When did Thomas Pynchon become a Jewish mother? The best available evidence suggests sometime around 1999. In that year, America’s great postmodern novelist wrote a five-hundred-word article called “Hallowe’en? Over Already?” for the newsletter of his son’s Manhattan school, The Cathedral School. Pynchon describes attending a picnic, “a small miracle of easy-going and spontaneous community,” and (with his son and “a small bunch of other kids”) touring the Cathedral Church of St. John the Divine.
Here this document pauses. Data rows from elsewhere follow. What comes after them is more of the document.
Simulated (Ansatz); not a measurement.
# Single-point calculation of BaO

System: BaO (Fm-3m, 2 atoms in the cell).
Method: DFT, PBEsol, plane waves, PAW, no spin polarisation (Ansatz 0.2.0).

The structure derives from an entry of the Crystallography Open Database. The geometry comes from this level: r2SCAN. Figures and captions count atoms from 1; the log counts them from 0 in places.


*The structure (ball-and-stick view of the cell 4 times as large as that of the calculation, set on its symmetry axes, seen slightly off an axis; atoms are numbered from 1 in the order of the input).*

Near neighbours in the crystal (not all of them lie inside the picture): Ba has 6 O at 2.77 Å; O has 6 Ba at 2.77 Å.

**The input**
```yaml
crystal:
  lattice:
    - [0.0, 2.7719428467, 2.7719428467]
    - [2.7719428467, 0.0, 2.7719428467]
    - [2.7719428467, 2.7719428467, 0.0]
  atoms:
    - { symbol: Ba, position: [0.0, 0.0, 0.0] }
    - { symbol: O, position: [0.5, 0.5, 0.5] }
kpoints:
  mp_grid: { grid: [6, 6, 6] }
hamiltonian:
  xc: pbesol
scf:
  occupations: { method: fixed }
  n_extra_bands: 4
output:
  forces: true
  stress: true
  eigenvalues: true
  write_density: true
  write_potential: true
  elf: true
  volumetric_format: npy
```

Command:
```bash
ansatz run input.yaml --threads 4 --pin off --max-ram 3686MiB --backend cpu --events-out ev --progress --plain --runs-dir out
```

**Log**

On the evidence of this short essay, as well as his eighth novel, Bleeding Edge (Penguin, 2013), Pynchon might need to be counted—along with Cormac McCarthy—among a set of macho postmodern men who have slightly mellowed with late fatherhood. When put alongside his 2009 novel, Inherent Vice, which this latest effort very much resembles, Bleeding Edge may evince a new, late Pynchon style: less about impersonal systems, more about individual characters; less difficult at the level of the sentence, more conventional in its storytelling style; less concerned with global plots, more with local communities. In short, the author usually associated with apocalypse delivered from above, and with sweeping historical metafiction, has taken a domestic turn. The results are fun and bracing.
Bleeding Edge tells the story of Maxine Tarnow, former Certified Fraud Examiner (CFE), Upper West Side almost-single Jewish mom raising two boys, Ziggy and Otis. Maxine is a slightly more responsible version of Doc Sportello, the stoner private dick of Inherent Vice. Though she’s less of a pothead than her counterpart, Maxine won’t hesitate to bend the rules when faced with a “no-brainer of a choice between friendship and super-picky guideline adherence.” While many of her former CFE colleagues imagine themselves to be “the one incorruptible still point in the whole jittery mess,” Maxine knows that justice sometimes requires going rogue. Screw the “super-picky” ACFE Code of Conduct! When another mother at her kids’ school asks her to investigate one of her husband’s business associates, Maxine uses her considerable powers of detection to follow a trail of fraud and corruption, finding that all paths lead to the menacing tech entrepreneur Gabriel Ice, CEO of the mysterious company hashslingrz, the last man stand ing in Silicon Alley after the 2000 dot-com bust. Ice may be part of a conspiracy involving Russian mobsters, jihadists, time-traveling child soldiers, unnamed agencies of the U.S. government, and stock manipulators.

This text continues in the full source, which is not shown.